A Demographic Shift Underway for Black Americans

The AP explores a movement from bigger cities to smaller ones
By Newser Editors and Wire Services
Posted Mar 14, 2022 11:04 AM CDT
Biggest Growth in Black Population in Smaller Cities
Brandon Manning, an assistant professor of literature at Texas Christian University, listens to a student during a seminar class in Fort Worth, Texas, on Feb. 15, 2022.   (AP Photo/LM Otero)

Brandon Manning and his wife were both born in the South and had been itching to return, but Manning didn't want to go back to his native Atlanta because of the traffic, housing costs, and sprawl. So, when he was offered a job teaching at Texas Christian University in Fort Worth, Texas, the couple decided to give the smaller city a chance. They weren't alone. The largest African American population growth in pure numbers over the past decade didn't take place in Atlanta or Houston, long identified as hubs of Black life, but rather in less congested cities with lower profiles: Fort Worth; Columbus, Ohio; Jacksonville, Fla.; and Charlotte, NC. Each gained between 32,000 and 40,000 new Black residents from 2010 to 2020, according to 2020 census figures.
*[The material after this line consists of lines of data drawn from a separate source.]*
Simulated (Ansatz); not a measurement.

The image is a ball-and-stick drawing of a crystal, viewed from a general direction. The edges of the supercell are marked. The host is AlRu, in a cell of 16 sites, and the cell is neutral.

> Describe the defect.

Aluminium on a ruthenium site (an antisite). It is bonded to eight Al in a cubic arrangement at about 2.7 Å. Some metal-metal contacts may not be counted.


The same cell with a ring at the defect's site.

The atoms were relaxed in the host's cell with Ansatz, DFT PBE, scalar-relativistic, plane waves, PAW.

Meanwhile, Black residents left the nation's largest cities, New York, Los Angeles, and Chicago, by the tens of thousands, per the AP. The Mannings are part of an emerging pattern of Black migration from larger cities to smaller ones, primarily in the South, according to Sabrina Pendergrass, an assistant professor for African American and African studies at the University of Virginia. After a decadeslong migration by Black people to Atlanta, "there's this feeling that ... it might be tougher to get an economic foothold if you wanted to open a business," Pendergrass said. "In cities like Charlotte, there's not as much competition."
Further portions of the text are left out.